Johnny Boy.

I could see our entire future developing right before my eyes; unfortunately, you didn't seem to receive the same premonition.
When we first met, you told me your name was John. Later I found out you were also called Johnny. It bothered me that you didn't share the other name with me, but only slightly.
I really started to get irritated when they started talking to you, and you clearly preferred it to conversing with me. You shared a friend with her, and it made me desire to find something to share with you.
Anything.
Later when you told her (the taken girl, nonetheless) that her belt was "tight," it made me jealous. Not of the belt, of course, because it was drop dead ugly, but because you liked something of hers. And it was at that moment that I realized that I would never be skinny enough for you (even though I'm thinner than average), never pretty enough, my hair would never be shiny and smooth enough.

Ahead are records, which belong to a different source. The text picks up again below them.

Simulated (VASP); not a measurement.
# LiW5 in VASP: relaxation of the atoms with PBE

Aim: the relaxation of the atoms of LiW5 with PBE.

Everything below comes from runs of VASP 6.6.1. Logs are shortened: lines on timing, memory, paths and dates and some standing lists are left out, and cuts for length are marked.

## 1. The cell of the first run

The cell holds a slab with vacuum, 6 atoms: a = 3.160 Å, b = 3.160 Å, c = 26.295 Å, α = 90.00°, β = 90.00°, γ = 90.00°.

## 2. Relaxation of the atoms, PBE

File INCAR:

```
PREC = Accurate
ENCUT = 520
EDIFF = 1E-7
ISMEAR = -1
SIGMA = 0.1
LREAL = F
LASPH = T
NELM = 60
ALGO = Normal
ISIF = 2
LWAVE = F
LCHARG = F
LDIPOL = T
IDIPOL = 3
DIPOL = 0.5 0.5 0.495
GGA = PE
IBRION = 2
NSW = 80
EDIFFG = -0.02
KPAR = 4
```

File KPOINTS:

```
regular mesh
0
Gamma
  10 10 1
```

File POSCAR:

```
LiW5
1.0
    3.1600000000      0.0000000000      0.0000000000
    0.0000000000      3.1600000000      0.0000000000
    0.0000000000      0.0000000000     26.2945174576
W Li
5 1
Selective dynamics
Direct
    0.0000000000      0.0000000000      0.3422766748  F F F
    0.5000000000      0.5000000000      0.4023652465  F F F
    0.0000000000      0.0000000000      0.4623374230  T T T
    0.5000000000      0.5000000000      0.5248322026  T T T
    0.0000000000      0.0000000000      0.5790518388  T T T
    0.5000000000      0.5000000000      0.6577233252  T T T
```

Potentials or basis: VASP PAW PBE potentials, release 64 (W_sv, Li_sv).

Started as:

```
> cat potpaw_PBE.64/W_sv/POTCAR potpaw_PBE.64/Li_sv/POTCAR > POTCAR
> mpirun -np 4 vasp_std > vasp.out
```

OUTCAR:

All in all, I could never have you.
After she showed you where the bathroom was, and when you came back you jumped over the side of the rail while simultaneously removing your button-down shirt to reveal a homemade tye-dye t-shirt
Your slim frame had my saliva glands working over-time, preparing to devour you like the beast that you are.
And of course when you resumed your position next to me on the couch, you also resumed ignoring me.
When you began talking to everyone else surrounding us, I knew all hope was lost. You would never be mine; with your dark sideburns, pale skin, short body with a height that matched mine.
I thought I was friendlier, I thought I was nicer, I thought I was funnier.
But apparently you did not, because the only time you would talk to me was when no one was watching.
I would be forever in your debt if you acknowledged my existence.